The Glasgow Financial Alliance for Net Zero (GFANZ), which represents more than $90 trillion (£66tn) assets in 40 countries, has published the ‘Call to Action’.

The report urges the G20 to:

  • Ensure economy-wide net zero targets are in line with the 1.5°C aims of the Paris Agreement.
  • Reform financial regulations to support the net zero transition.
  • Phase-out fossil fuel subsidies and fossil fuel goals.
  • Make net zero transition plans mandatory, along with climate reporting for public and private enterprises by 2024.
  • Unlock the trillions-worth of climate finance needed to support developing economies reach net zero.
  • Stop illegal deforestation by working alongside businesses and farmers.
  • Promote sustainable regenerative agricultural practices and make these a viable alternative.
  • Improve the quality standards of offsetting.
  • Support research to help lower the cost of green energy solutions such as green hydrogen, sustainable aviation fuels and sustainable infrastructure.

The firms in GFANZ are all members of the UN’s ‘Race to Zero’ campaign and have all set net zero targets for 2050 at the latest.

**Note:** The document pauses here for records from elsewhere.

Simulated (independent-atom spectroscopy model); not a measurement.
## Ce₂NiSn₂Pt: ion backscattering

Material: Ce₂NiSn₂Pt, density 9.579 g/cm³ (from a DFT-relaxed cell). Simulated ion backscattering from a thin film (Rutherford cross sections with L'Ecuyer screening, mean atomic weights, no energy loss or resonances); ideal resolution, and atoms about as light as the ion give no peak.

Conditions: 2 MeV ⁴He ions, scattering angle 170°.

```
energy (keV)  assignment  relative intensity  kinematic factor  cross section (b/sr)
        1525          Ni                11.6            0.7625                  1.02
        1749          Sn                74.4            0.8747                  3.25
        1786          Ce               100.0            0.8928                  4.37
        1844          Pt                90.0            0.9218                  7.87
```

Mark Carney, UN Special Envoy for Climate Action and Finance and Prime Minister Johnson’s Climate Finance Advisor for COP26, said: “Through GFANZ, the best of the global financial system has committed to net zero. The scale of these commitments – over $90tn of balance sheets – is approaching the enormous financing need for the global transition.

“But financial firms can’t deliver sustainable economies alone – clear, credible and ambitious climate policies are needed from G20 governments.

“The next few weeks in this decisive decade will help determine whether we avoid climate catastrophe. The core of the financial sector is stepping up – it’s time for major economies to do the same.”